Preview: environmental and climate disclosures in the UK for Green GB Week

Following the release of the very clear call to action stemming from the IPCC report “Global Warming of 1.5°C”, the beginning of Green GB Week comes at the perfect time to highlight the concrete solutions that are available for businesses and the public to contribute to lowering global emissions and keeping the world on a safe track.

The first-ever week designed to raise awareness on the opportunities of a low-carbon economy is putting clean growth in the spotlight, highlighting the benefits for businesses and the wider public that low-carbon initiatives and activities are already providing.

A crucial part of this week is the focus on financing the low-carbon economy, the big question of how to shift capital towards environmentally sustainable business activities. 

CDSB supports this focus area, helping companies to disclose high quality environmental information via mainstream reports and thus providing investors and other stakeholders with the information they need to make sustainable investments. 

At the end of November, CDSB and CDP will be releasing a key piece of research in this space, looking at the implementation of the EU Non-Financial Reporting (NFR) Directive across Europe, to understand the effectiveness of the existing regulation in allowing companies to provide the right information to investors, in a timely and consistent way.

To celebrate Green GB Week, we are today releasing a preview of the data from the UK companies analysed, to show the progress on corporate disclosure of environmental and climate change information in the UK. 
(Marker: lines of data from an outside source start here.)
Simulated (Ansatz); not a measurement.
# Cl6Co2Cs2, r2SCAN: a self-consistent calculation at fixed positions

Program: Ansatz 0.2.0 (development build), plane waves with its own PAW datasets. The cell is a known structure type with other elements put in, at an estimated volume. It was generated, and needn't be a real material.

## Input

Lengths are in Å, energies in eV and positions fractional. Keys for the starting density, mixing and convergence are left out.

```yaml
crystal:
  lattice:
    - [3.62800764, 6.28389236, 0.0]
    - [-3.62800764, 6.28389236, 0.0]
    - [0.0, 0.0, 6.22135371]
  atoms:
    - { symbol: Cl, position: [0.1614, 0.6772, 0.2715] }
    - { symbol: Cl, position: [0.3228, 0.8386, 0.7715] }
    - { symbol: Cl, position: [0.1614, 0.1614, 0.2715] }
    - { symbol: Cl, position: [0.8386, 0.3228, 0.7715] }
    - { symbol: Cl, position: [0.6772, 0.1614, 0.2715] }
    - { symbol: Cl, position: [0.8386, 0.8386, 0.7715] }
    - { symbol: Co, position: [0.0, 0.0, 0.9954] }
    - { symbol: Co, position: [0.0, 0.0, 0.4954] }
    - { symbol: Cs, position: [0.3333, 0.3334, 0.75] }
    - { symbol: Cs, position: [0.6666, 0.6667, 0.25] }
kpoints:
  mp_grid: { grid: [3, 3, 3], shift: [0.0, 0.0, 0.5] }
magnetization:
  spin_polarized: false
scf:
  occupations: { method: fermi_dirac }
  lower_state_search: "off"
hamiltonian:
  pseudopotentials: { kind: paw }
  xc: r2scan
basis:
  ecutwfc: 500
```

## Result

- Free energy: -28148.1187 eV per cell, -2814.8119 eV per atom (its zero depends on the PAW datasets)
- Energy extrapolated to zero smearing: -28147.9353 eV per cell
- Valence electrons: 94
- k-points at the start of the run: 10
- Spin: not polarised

The research analysed the annual reports of 16 UK companies, with a combined market capitalisation of over €1 trillion, focusing on the information disclosed against the requirements of the transposition of the NFR Directive.
The report found that:

  • While 75% of UK companies include a description of policies related to environmental or climate change matters, only 63% include information on the due diligence processes implemented in relation to environmental or climate change matters;
  • 69% have at least one target for non-financial information, such as GHG emissions, water or energy usage, energy efficiency, renewable energy, recycling and sustainable procurement;
  • 81% have Board oversight of climate or environmental matters, but only 50% have management oversight of the same matters.

The report, to be published next month, will provide an in-depth analysis of how UK companies compare to their EU peers, providing clear recommendations for policymakers and companies across Europe on how to provide better information to markets.